Review of St. Louis Woman at The Midnight Company

    Joe Hanrahan writes and produces and performs some of the best plays around here. Not only is it good writing, it’s good theatre, and it’s good material, with its own twist on something that might start out looking familiar. 

    But his Midnight Company’s current production is not so much a play as it is a cabaret performance. He calls it St. Louis Woman, and that’s what it is, song and stories by and about St. Louis women. He researched the familiar and the less familiar about them to form the informative material about the women and their songs. They are told and sung by LAKA, a terrific young singer, storyteller and dancer. Hanrahan directed it. Music director and keyboard player Corey Patterson and percussionist Gabe Bonfili accompany the songs and sometimes the stories. Choreographer Ashley L. Tate guided LAKA through the changing dance styles of the twentieth century. Michael Musgrave-Perkins’ video design moves scenes of St. Louis through the years with iconographic images of the women and their colleagues. Liz Henning’s costumes we recognize for each of the women. Tony Anselmo designed lighting, Kevin Bowman designed the production, Philip Evans consulted on the audio and Bruce Bramoweth on the music.

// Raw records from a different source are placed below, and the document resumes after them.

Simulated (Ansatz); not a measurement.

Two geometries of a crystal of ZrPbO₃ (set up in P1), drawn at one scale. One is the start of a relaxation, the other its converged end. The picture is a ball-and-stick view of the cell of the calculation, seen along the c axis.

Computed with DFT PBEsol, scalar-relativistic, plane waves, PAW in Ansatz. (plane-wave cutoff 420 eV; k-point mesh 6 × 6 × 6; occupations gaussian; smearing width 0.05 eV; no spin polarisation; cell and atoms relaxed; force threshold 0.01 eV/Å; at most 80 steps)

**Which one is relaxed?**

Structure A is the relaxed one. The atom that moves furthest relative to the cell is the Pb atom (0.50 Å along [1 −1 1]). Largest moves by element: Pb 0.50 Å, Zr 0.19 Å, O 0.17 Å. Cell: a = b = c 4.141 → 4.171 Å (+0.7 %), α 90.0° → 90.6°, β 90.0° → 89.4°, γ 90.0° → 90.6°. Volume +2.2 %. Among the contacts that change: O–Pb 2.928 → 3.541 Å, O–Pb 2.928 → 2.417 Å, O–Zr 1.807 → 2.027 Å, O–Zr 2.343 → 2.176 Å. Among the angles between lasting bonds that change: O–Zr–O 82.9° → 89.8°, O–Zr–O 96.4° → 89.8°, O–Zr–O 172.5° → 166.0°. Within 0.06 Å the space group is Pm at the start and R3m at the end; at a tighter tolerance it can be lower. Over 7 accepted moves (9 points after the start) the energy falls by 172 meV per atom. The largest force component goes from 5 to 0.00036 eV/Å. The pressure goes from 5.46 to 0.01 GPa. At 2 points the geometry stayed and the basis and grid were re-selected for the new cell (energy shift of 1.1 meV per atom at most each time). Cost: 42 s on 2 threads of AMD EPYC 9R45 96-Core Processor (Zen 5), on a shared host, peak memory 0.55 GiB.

    Our chronological journey with St. Louis women begins with the twentieth century and Frankie Baker, the Frankie of Frankie and Johnny and the song that told the world about a St. Louis woman. Frankie was soon followed by W.C. Handy’s St. Louis woman, who gives her rivals the St. Louis blues, stealing their man. Next LAKA becomes a singer who was quite different from those two. Willie Mae Ford Smith became the most influential Gospel singer in the country and made St. Louis the home of Gospel music.

    LAKA spends some time with Freda Josephine McDonald, from Frankie and Johnny’s neighborhood, known to the world as Josephine Baker, star of Paris’s nightclubs and theatres, hero of France’s World War II Resistance and of the American Civil Rights Movement.

    After intermission it’s time for rock ’n’ roll and Tina Turner, Fontella Bass, and Ann Peebles. And a dancer, Katherine Dunham, born in Chicago, student of the dances of the Caribbean Islands, innovator of American dance, famed teacher in Edwardsville and East St. Louis. And another civil rights activist, and dancer, and actor, and especially a writer, native St. Louisan Maya Angelou.

    Joe Hanrahan’s script challenged LAKA with each and all of these St. Louis women. She met the challenges with style and grace, and with an admiration and respect for each of them that she shared with each of us, to our great pleasure in a richly satisfying evening.